The Royal Palace on the Dam Square is still in use as an official palace by the Dutch royal family, who mainly employ it for royal receptions, ceremonies and other official occasions.
No Dutch royals live in the palace, and most of the time large parts of the building are open to the general public as a museum. There are regular guided tours or free audio tours available to visitors.
History of the Royal Palace Amsterdam
The Royal Palace was originally built in the Dutch Golden Age - the seventeenth century - as a prestigious new city hall. Its lavish architecture was meant to be expressive of the wealth and success the ruling social elites of Amsterdam who financed its construction. Many of the sculptures and large oil paintings that can be viewed in the palace are representative of this period in Amsterdam's history. At the time it was built, the new city hall of Amsterdam was the largest non-religious building in Europe.

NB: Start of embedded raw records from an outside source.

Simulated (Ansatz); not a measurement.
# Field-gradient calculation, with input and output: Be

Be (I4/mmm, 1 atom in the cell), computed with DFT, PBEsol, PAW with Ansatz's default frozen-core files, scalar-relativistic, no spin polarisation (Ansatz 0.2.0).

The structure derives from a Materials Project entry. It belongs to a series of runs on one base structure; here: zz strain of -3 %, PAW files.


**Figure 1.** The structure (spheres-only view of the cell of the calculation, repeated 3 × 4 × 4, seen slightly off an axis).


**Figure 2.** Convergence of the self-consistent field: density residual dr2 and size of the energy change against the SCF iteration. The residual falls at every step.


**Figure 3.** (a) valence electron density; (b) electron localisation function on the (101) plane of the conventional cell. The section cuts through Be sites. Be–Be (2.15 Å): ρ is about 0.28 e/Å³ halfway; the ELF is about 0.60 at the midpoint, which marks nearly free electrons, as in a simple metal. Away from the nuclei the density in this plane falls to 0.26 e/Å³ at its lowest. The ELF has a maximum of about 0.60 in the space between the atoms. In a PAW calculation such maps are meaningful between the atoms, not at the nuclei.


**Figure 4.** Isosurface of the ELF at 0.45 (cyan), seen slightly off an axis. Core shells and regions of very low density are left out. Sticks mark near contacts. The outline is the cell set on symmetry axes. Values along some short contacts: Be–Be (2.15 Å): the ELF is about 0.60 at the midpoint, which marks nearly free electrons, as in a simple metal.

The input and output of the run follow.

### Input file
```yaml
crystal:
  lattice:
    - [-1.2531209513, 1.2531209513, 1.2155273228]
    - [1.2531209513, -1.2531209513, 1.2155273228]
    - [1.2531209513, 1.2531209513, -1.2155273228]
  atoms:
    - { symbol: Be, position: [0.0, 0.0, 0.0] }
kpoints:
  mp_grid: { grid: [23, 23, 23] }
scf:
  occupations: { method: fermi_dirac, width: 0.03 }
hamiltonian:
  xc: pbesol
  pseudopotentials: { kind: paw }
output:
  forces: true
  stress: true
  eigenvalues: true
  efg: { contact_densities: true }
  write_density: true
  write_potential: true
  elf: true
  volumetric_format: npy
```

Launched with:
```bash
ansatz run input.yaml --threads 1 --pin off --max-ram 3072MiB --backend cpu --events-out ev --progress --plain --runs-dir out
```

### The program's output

The building functioned as Amsterdam's city hall until 1808, when it was first designated a royal palace by Luigi Napoleone Buonaparte, who was formally made king of the Netherlands in that year by his brother, the famous French conqueror. Just two years later the Royal Palace would even be Imperial Palace for a short period, when the Netherlands were formally annexed by Napoleon's French empire. The French period in the history of the palace is still very visible in the interior decoration, mainly in the large collection of classical French furniture that can be admired there.
After Napoleon's definitive defeat at Waterloo, the Amsterdam city council decided to offer the palace to the Dutch Royal family, who have been it's proprietors ever since.